Coming out of Drupalcon in Boston, there's a lot of buzz in the community about RDF and Drupal's future. RDF was a prominent theme in Dries' keynote address. Boris Mann and I were chatting at Drupalcon about RDF and Drupal and I thought I'd jot down these notes while they're fresh in my mind.
From the start, Drupal has focused on enabling collaboration. The quintessential Drupal website is not based on a single central authority; it's a collective enterprise.
Take drupal.org. Hundreds of thousands of people come together to pool knowledge, just as thousands of individuals contribute to the software itself. There is authority, but not a sort that's claimed or granted--it's earned. We each select where to place our trust, based on others' reputations and track records. It's all about collaboration.
It's right there in the Drupal mission:
By building on relevant standards and open source technologies, Drupal supports and enhances the potential of the Internet as a medium where diverse and geographically-separated individuals and groups can collectively produce, discuss, and share information and ideas.
And in the somewhat cryptic Drupal slogan: "community plumbing".
If this is what Drupal looks like on an individual website, what would it look like as a tool for freely pooling and sharing information among many sites across the internet? What data pooling technology would best fit Drupal's "community plumbing" culture and approach?
It would be a decentralized technology that doesn't rely on one central hub or site but rather enables all sites to produce, share, and enhance information. It would enable any site selectively to choose where to invest its trust. It would be standards-based and well supported in the open source community. It would be build from the ground up around the principle of pooling information.
In short, it would look a lot like RDF.
Resource Description Framework (RDF) is a standard developed by the World Wide Web Consortium. RDF and its sister technologies provide standard ways to describe, encode, and request information. Then again, there are lots of other approaches out there that can also do this--isn't this what web services in general are all about? What's the special sauce?

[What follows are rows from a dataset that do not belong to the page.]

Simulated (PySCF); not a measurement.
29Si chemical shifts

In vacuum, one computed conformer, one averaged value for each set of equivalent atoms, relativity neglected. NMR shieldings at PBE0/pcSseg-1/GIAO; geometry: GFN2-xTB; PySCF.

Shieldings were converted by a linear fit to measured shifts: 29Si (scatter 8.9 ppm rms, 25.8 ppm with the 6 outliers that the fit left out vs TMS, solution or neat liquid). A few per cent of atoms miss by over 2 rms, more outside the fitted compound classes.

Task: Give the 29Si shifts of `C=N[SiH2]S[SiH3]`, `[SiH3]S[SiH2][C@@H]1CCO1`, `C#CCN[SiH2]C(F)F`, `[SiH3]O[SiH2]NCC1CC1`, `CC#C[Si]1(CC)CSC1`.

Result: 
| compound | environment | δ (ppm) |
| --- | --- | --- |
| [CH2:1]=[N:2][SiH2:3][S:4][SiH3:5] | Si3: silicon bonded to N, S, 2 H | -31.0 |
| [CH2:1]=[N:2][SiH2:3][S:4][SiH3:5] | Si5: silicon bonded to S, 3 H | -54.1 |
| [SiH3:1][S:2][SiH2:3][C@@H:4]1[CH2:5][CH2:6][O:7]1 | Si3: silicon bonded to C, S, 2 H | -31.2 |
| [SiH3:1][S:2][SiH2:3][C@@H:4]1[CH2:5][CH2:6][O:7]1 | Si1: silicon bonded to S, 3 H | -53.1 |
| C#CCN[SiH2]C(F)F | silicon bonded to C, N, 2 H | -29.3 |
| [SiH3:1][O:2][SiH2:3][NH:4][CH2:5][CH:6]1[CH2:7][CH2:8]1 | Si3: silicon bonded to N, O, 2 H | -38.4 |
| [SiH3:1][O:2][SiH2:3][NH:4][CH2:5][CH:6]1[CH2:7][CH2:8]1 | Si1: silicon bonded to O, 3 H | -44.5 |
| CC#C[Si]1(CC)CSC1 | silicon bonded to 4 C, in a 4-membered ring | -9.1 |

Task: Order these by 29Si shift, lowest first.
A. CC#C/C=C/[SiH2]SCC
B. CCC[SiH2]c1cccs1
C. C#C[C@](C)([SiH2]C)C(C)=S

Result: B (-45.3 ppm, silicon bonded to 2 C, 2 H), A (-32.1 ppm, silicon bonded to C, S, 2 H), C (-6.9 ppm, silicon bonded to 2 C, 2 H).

On the surface, RDF's terminology can be daunting--at least, it was for me. Read just a few sentences and you're already up against concepts like "triples" and terms that seem to have more to do with grammar or syntax than technology: subjects, predicates, objects. The good news, though, is that it boils down to a very simple idea: any information, no matter how complex, can be communicated through a series of individual statements.
Say we're talking about, I don't know, folk music CDs, and we want to offer musicians' reviews of them. That's a lot of information, but it can be broken down. If we started at the absolute beginning, we might begin by making statements about things that exist and their characteristics:
- There is such a thing as a person.
- A person can have a name.
- There is such a thing as a CD.
- A CD can have a title.
- A musician is a person.
- There is such a thing as a review.
- A review can be of a CD.
- A musician can make a review.
- and so on....
In for example an SQL database, this sort of information might be in a table schema. So, appropriately, in RDF it's in RDF Schema format.
Then there's a set of more specific statements; this is the sort of thing that goes into RDF proper.
- There is a person with the name "Janet".
- Janet is a musician.
- There is a CD.
- This CD has the title "Himalayan Folk Melodies".
- Janet created a review of "Himalayan Folk Melodies".
Finally, having covered the basics, we're on to more interesting information, like statements on the actual reviews Janet made.
We end up with knowledge encoded in discrete statements, ones that can be assembled and combined in many ways to produce different sets of information.
RDF technologies are fundamentally organized around the principle of pulling together rich sets of information from diverse statements. Crucially, those statements can come from anywhere. RDF doesn't assume a single source or any central authority. Anyone can offer up information. And anyone can selectively add to and enhance what someone else has put up, choosing which sources to trust and build on. Information is the sum of many individual statements or contributions. Statements could come from a single source or could just as well be knit together from hundreds of sources, each of which is adding just what it knows best.
Is this picture starting to sound familiar?
We have some brilliant minds in the Drupal community--you only have to spend an afternoon with someone like chx to realize that. But in important ways, no one on their own is as intelligent as we can be together. The best work takes everyone's expertise and energy.
If that principle's true of the contributors to a single project or site, doesn't it hold as well for larger networks--like the world?
Returning to our CD review example. Our musicians' site is offering album reviews. Sure, the site could invest all the time and energy needed to build up and maintain a database of CDs and their publication data. But why? Other sites specialize in such information. Better to choose a dependable source for the base data and focus on adding just your own core expertise.
Now a third site - say, for music fans in general - can take both the album data and the review information and add something new--fan recommendations, whatever. And the internet as a whole starts to look more and more like our quintessential Drupal site--a collective production drawing on everyone's contributions.
Thanks to arto and others, http://drupal.org/project/rdf, we're starting to see a set of tools that promises to make inter-site collaboration as central a part of Drupal as single-site collaboration is today.
So I'm excited by the vistas RDF is opening up. So far I can only catch glimpses, but they're enough to make me want to see much more.